The South African Human Rights Commission (SAHRC) on Thursday, 18 November heard how police in Pietermaritzburg were allegedly ordered to stand down and not respond as widespread looting and the destruction of infrastructure continued relentlessly during the July unrest in KwaZulu-Natal and Gauteng.
“I called and there was literally no response from anywhere, we were alone, just helplessly watching scenes unfold,” Melanie Venes, the chief executive of the Pietermaritzburg Midlands Chamber of Business, told the SAHRC during its public hearings into the violence triggered by protests against former president Jacob Zuma’s incarcaration for contempt of court.
“The looting went on for days. People sat on the side of the road on top of their looted goods waiting for transport to arrive. There was no response, no adequate suitable response during the unrest and afterwards.”
Venes’s testimony echoed that of Ntethelelo Mkhize, who appeared before the commission the day before, on Wednesday. Mkhize claimed there was no police assistance when he was shot twice, his friends killed, and others assaulted in the streets of Phoenix on 12 July.
“We have been directly told by some of the police personnel that they were told to stand down, and that they weren’t allowed to respond,” Venes added on Thursday.
When evidence leader Buang Jones asked who gave the instruction, Venes said the police personnel was not specific, only that it came from “the leadership”.
She added: “There were police officers that said it took everything in them to obey the orders that they were given because their instinct was to respond and react.”
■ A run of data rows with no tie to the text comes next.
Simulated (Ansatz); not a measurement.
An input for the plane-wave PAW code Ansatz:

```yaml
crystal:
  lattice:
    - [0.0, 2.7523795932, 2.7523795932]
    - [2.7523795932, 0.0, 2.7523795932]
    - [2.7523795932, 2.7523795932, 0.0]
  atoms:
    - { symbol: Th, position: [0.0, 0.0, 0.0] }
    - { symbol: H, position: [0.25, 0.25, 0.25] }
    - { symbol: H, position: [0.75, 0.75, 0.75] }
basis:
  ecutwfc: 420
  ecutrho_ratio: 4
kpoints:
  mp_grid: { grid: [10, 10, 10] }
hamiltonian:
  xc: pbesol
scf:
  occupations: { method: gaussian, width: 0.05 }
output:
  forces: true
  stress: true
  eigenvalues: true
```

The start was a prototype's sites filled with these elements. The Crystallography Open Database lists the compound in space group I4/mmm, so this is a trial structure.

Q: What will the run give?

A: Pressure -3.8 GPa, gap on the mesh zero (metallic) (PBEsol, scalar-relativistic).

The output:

Asked who told her about the police being ordered to stand down, Venes said she received her information from two police officers. She did not disclose the names of the officers, but told the panel she would ask the officers if she could do so.
According to Venes the business chamber and the police had a “very good” relationship before the July unrest, with regular interaction taking place through the forum Business Fighting Crime. The two entities also worked together to inform businesses about crime patterns.
Jones asked whether the chamber had received any information or warning from the police prior to the unrest, to which Venes responded: “No, we didn’t.”
Referring to conflicting reports regarding the availability of tear gas, Venus told the SAHRC panel that initially members of the public understood that the police had no tear gas to use on the large crowds.
“We were told at the time that there was no tear gas, but there was plenty of it. They were not allowed to use it,” claimed Venes.
Venes indicated she believed there had been an insurrection with a strong element of political rhetoric motivated by so-called radical economic transformation (RET) groupings.
She said there was a “tendency to make what happened in July largely about inequality [and] I think people who led that insurrection, they utilised that to their advantage”.
“It was too well orchestrated, and standing in those businesses and watching what was sprayed all over those walls … the ‘free Zuma’, and ‘Ramaphosa must go back to Venda’, the expletives about white monopoly capital, the rhetoric was very clear that it had a clear political undertone and had more to do with power,” said Venes.
The Pietermaritzburg Midlands Chamber of Business has around 700 members ranging from macro entities to smaller businesses.
According to Venes the chamber was overwhelmed from “all sides” of Pietermaritzburg by members asking for help.
“It was an absolutely devastating time that I don’t ever want to see repeat again. I was just inundated with calls from my members from all sides of town, asking desperately for help, because they were being raided and looted and fires were being set and vehicles stoned and it was just absolute chaos,” she said.
The SAHRC continued its public hearings on Thursday which will run until 3 December. Submissions to the commission can also be made until Friday, 19 November.